Another hydrangea, and why not?  It has made the effort to flower, and so beautifully.  Today on Button Moon, glowing in the low and most welcome sunlight, it was hard to believe that it wasn’t blooming just for our delectation.  Of course it doesn’t care a fig what we think.

Demarcation

After very enjoyable, but rather hectic, weekend it was a treat to spend the day on Button Moon.  Even better I was joined by my friend Pickle.   First we surveyed the garden.  I was looking for progression and regression in order to make an accurate assessment of horticultural jobs and their relative urgency.  Pickle was compling an inventory of sticks, balls and miscellaneous toys including Pink Piggie.  Later I picked pears and apples, collected seed, weeded re-emerging ground elder and dead-headed herbaceous plants. Pickle rolled in badger poo.   So pleased we didn’t get our jobs mixed up.

Bright Side

poppy

There are some advantages to persistent mizzle, even when you are out in it all day, stewing like an old turnip in head to toe waterproofs, the only ventilation provided by a leaking boot.  They are as follows:

  1. Good company, both human and canine, although a degree of encouragement was dispensed from the dry side of a window (yes Pickle I am talking about you, fair weather friend).
  2. Excused the chore of lugging watering cans up and down steps (lucky as a strategic tennis ball was positioned at the very top) (anyone else think this is a bit suspect?) (and what was that piece of paper I was asked to sign the other day?)
  3. Rapid weight loss, although unfortunately only temporary, it went straight back on when I partook of my early evening quart of Merrydown and black.
  4. Photogenic raindrops on refreshed flowers.

Pursuit

coreopsisThe annual wildflower mix on Button Moon is still going strong, with tickseed and late marigolds  beginning to take over from the linum and nigella.   This is great news not only for us but for the host of pollinators who are enjoying these riches.  Today I pursued, in the nicest non stalker like way, a tiny blue butterfly.  She landed, briefly, on Eschschlotzia californica ‘Red Chief’ which is lolling about on the adjacent bed.  With a zoom and a lucky shot I captured her, before she flitted off again, blissfully unaware of the huntress.

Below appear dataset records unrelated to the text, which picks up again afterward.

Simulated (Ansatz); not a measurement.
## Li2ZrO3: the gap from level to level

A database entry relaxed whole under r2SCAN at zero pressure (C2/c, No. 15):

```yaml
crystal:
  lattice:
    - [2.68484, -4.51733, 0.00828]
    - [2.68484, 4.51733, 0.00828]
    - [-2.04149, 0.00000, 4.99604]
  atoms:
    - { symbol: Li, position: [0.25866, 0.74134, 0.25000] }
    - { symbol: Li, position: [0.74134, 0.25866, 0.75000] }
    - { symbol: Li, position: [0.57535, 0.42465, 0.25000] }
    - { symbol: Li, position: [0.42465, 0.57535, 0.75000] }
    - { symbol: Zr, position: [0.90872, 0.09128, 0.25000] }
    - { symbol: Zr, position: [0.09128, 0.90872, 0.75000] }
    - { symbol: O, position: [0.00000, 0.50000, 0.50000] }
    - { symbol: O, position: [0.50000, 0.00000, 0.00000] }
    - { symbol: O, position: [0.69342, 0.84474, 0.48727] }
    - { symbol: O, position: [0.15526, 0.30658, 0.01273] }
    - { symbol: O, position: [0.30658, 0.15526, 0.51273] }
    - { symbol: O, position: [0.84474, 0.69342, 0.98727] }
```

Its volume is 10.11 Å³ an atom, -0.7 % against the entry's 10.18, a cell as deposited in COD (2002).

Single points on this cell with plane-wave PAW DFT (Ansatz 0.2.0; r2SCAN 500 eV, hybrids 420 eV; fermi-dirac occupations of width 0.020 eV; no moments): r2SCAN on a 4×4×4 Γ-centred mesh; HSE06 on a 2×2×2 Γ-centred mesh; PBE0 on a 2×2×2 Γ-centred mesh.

Eschsholtzia californica 'Red Chief'

Weeds and Wildflowers

Linum

One of my first tasks on Button Moon was to pick out the weeds from a sowing of wildflowers.  I was stumped.  Wildflowers.  Weeds.  Aren’t they the same thing?  I was worried that my dumbfounded look was not impressing my new employers.  Pickle the Jack Russell looked disappointed at my reticence.  The silence was awkward.

Inaction was not an option.  I did my best. We decided that the perennials were a disaster, mostly nasturtium and dandelion.  The annuals more promising.  Some were obvious, I shimmied around others.

This linum survived, as did many others.  All beauties, none of them weeds, as few of us are in our mothers’ eyes.